November layoffs at U.S. firms surged to their highest monthly level in nearly seven years during November, led by the financial and auto sectors, according to separate reports released Wednesday.
Job cuts announced in November totaled 181,671, up 61 percent from October and 148 percent higher than November 2007, when job cuts totaled 73,140, outplacement firm Challenger Gray & Christmas said in a report released on Wednesday.
A separate report by ADP Employer Services put the November job cuts at 250,000 jobs.
The November planned layoffs was the largest monthly toll since January 2002, when employers announced a record 248,475 planned layoffs.
Friday's job report is looking, well, terrible.
Let me add this as well. My own read on the next year is the following.
1.) So far we've lost about 16% of the total jobs created during the latest expansion (7.2 million created and 1.2 million lost). I'm obviously expecting that number to increase. The worst rate of job loss during a contraction over the last 60 years is 50% -- meaning, the percentage of jobs lost of all those created during the expansion. So, assuming a terrible rate of job loss -- say 250,000 to 300,000 a month, that means we've got about 6 months of job losses before we get to 50% rate of job losses.
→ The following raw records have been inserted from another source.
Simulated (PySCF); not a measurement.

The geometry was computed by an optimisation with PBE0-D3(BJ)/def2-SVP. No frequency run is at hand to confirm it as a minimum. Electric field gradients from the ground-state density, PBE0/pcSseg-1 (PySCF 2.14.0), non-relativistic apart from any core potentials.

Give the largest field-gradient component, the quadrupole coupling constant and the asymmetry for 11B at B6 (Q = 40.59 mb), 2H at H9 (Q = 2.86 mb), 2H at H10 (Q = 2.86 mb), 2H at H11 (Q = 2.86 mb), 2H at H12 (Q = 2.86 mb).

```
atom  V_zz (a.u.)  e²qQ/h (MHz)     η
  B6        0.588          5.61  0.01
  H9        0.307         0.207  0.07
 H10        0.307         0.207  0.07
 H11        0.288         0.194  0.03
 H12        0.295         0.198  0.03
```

2.) It's pretty obvious the new administration is considering a big stimulus bill. Assuming it will be large enough it should be enough to prevent a serious downturn. By large enough, I'm thinking $500 billion or so. Assuming that to be the case, we're looking at at least two more quarters of serious problems, probably followed by at least an additional two quarters (3Q - 4Q 2009) of really slow growth.
That means next year is shaping up to be a pretty bad year.